The Government of Canada, the Government of Quebec and Pekuakamiulnuatsh Takuhikan, a band council that represents the Pekuakamiulnuatsh First Nation, entered into successive tripartite agreements on police services in the community of Mashteuiatsh in Quebec. The agreements had three main purposes: to establish and maintain an Indigenous police force, Sécurité publique de Mashteuiatsh (“SPM”), providing services adapted to the Indigenous community of Mashteuiatsh; to set the maximum financial contribution by Canada and Quebec to the SPM’s operation; and to entrust the management of the SPM to the band council. The contracting parties included a clause permitting the renewal of the agreements to ensure the maintenance of the police force over time.
Between 2013 and 2017, the government funding provided for in the agreements proved to be inadequate on its own to ensure the maintenance of the SPM. The SPM had an operating deficit at the end of each fiscal year. As a result, the band council had to assume deficits totalling $1,599,469.95. It brought legal proceedings claiming reimbursement of the accumulated deficits from the governments of Canada and Quebec. The band council rested its claim on two main bases: a contractual basis under private law, grounded in the provisions of the Civil Code of Québec, and a public law basis anchored in the principles of Aboriginal law. The band council alleged that Canada and Quebec had refused to genuinely negotiate the agreements’ funding clauses, which was a breach of both the requirements of good faith and the obligations flowing from the honour of the Crown.

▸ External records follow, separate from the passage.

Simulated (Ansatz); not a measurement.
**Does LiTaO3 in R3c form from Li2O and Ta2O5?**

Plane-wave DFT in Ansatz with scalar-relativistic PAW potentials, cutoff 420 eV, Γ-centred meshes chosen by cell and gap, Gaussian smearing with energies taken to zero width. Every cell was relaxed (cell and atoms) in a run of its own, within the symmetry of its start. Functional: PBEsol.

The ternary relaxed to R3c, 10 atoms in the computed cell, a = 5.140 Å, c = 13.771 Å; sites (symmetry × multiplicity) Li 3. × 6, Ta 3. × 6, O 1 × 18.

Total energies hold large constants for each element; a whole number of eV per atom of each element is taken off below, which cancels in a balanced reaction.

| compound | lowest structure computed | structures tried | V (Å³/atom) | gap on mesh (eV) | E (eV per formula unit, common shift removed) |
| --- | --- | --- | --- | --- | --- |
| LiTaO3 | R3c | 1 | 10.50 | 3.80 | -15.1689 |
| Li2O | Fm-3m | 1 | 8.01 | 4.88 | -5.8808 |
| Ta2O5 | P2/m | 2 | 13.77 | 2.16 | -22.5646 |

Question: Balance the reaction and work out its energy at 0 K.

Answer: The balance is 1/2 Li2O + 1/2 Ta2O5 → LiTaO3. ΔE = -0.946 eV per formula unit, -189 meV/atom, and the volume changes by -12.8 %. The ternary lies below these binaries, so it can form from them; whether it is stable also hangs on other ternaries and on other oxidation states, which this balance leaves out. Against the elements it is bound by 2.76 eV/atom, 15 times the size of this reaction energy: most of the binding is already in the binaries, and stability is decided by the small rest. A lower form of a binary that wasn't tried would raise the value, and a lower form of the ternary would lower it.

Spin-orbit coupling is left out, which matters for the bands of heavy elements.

The trial judge dismissed the band council’s application, holding that the contract was the law of the parties and that the honour of the Crown did not apply. The Court of Appeal set aside that judgment and ordered Canada and Quebec to pay their respective share of the total amount of the accumulated deficits, $832,724.37 for Canada and $767,745.58 for Quebec. In the Court of Appeal’s view, the governments’ refusal to provide enough funding to meet the SPM’s needs justified finding both a violation of the principle of good faith and a failure to uphold the honour of the Crown. Only Quebec appealed from the Court of Appeal’s decision, Canada having paid the amounts awarded against it by that court.
The Supreme Court has dismissed the appeal.
The Government of Quebec was subject to obligations relating to the renegotiation of the agreements.
Writing for the majority, Justice Kasirer concluded that Quebec’s refusal to renegotiate its financial contribution when the agreements were renewed was not in keeping with the principle of good faith, a source of private law obligations set out in article 1375 of the Civil Code of Québec, which requires parties to conduct themselves in good faith in the performance of a contract. It was also a breach of the obligation to act in a manner consistent with the honour of the Crown, an obligation under public law that Quebec had to fulfill in performing the tripartite agreements. As to the manner of remedying the breach of the requirements of good faith, the record does not make it possible to assess compensatory damages in conformity with the principles of corrective justice. However, with regard to the remedy meant to restore the honour of the Crown, which is rooted in reconciliatory justice, an award of damages equal to the accumulated deficits is an appropriate measure that will enable the contracting parties to undertake future negotiations with equanimity.